Acid-gas removal for cycling, disposal

Environmental concern due to greenhouse gas emissions has given ever-rising importance to the reinjection of CO2 removed from natural gases, either for enhanced oil recovery (EOR) or just simple disposal to a depleted reservoir to avoid atmospheric venting.

Moreover, with the growing acceptance of H2S reinjection as an alternative to costly sulfur recovery to a diminishing sulfur market, many very sour gas wells can now be reconsidered as exploitable. Many of these wells had been shut-in to reduce production costs.

In any case, acid-gas reinjection to a disposal reservoir could make exploitation of sour-gas reserves attractive even in a flat-gas-price scenario. Because H2S and CO2 are reinjected underground, there are no CO2 or sulfur emissions to the atmosphere.
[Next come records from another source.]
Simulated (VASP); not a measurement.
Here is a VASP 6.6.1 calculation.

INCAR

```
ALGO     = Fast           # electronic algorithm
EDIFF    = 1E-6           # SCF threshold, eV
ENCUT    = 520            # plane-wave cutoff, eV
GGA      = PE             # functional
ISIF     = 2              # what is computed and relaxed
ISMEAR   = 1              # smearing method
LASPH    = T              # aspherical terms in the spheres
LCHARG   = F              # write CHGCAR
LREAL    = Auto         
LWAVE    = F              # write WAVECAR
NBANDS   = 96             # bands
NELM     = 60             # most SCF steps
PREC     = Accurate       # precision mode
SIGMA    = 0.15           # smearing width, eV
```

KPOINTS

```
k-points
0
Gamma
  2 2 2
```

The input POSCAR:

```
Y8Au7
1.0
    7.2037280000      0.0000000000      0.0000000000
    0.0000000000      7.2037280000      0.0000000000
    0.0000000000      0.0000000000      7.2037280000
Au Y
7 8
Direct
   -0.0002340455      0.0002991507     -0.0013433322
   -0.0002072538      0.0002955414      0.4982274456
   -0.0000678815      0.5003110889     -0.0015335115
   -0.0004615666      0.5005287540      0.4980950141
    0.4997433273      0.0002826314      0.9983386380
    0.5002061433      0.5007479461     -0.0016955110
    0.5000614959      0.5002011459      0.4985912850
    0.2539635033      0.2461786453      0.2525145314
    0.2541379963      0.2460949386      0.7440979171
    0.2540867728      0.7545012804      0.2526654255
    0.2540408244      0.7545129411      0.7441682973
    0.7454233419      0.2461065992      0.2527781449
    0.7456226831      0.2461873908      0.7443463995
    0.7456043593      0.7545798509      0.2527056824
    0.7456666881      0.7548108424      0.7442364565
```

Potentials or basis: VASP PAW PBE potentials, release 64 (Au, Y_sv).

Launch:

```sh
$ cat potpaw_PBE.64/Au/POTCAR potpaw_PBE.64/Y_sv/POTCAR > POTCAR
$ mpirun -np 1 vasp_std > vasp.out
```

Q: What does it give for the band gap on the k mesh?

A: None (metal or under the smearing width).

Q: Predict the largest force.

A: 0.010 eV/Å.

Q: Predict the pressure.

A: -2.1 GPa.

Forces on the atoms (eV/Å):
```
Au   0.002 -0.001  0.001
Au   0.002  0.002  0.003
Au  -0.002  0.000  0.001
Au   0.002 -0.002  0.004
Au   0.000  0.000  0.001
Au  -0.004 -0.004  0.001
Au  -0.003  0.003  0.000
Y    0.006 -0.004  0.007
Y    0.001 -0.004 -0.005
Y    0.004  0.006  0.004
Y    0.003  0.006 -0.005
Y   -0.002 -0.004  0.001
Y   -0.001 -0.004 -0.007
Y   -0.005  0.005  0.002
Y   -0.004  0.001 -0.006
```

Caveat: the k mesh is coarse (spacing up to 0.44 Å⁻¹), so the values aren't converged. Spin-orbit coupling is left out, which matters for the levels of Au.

Acid-gas removal from marketable hydrocarbons is the first step in sour gas production, and several acid-gas-removal processes are available.

For maximum versatility and economic benefit, the overall process scheme should have:

  • High capacity for acid-gas removal with minimum hydrocarbon coabsorption.
  • Easy regeneration by pressure letdown with minimal thermal input, as coproduced heat energy of the Claus unit is no longer available.
  • Liberation of acid gases at some pressure and preferably cold and dry.
  • Possibility of adapting regeneration pressures to interstage acid-gas compression.

Physical solvent processes give some, but not all, of the above qualities. The Selexol process has a number of industrial references, most of them for synthesis gas deacidification and some for natural gas treatment.6-8

A methanol-based refrigerated-solvent process such as Ifpex-2 from the Ifpexol technology matrix of IFP is also a good contender.9

Physical solvents, however, have a high affinity for hydrocarbons, and the separated acid-gas stream contains large quantities of valuable hydrocarbon products.

Chemical solvent processes generally have a higher energy requirement than physical solvent processes, but do not absorb hydrocarbons. Among these, the Activated MDEA process from TotalFinaElf, discussed earlier, which removes H2S completely and CO2 as required, has a low energy requirement thanks to the ability of the Activated MDEA to liberate the bulk of the acid gases in a simple flash (flash procured regeneration).

With the exception of acid-gas dryness and pressure, the Elf Activated MDEA process meets all of the above-listed characteristics for reinjection, most remarkably the liberation of acid gases without hydrocarbons.

This not only reduces sales-gas shrinkage but also reduces recompression flowing capacity.

The very low hydrocarbon content of the acid gas produced by the Activated MDEA process is another factor in the wellhead pressure requirements because hydrocarbons reduce the density and water solubility of the pressurized acid-gas fluids.

The only disadvantage of the Activated MDEA process is the liberation of the acid gases at low pressure.

Hybrid solvent processes mix a physical solvent with a chemical solvent, combining some of the advantages of physical solvent processes with those of chemical solvent processes.

The Sulfinol process is often used in sour-gas deacidification. Its energy requirement is relatively low, but hydrocarbon coabsorption is higher than that of an amine process.

The cost of acid-gas removal strongly depends on feed-gas acid content and the downstream acid-gas compression reinjection network. The reinjection well's completion design is strongly influenced by the acid-gas quality. In the case of very sour gas, the combination of a bulk-removal step ahead of the final sweetening unit can reduce the overall acid-gas removal cost.

If the acid gas is reinjected, the bulk-removal process should be able to preextract or recover acid gas in liquid phase and at high pressure for pumping to reinjection pressure.

Bulk H2S removal for disposal

The proposed process for treating very sour gases (i.e., with an acid-gas content greater than 20%) with reinjection of the separated acid gases to a disposal reservoir incorporates a special patented H2S preextraction step upstream of the Activated MDEA acid-gas removal process.

In this upstream step, called Sprex,10 a substantial amount of the H2S and some of the CO2 are "preremoved" from the wet raw gas as a pumpable liquid stream. This liquid will essentially contain by solubility all the water of saturation that comes with the inlet raw gas.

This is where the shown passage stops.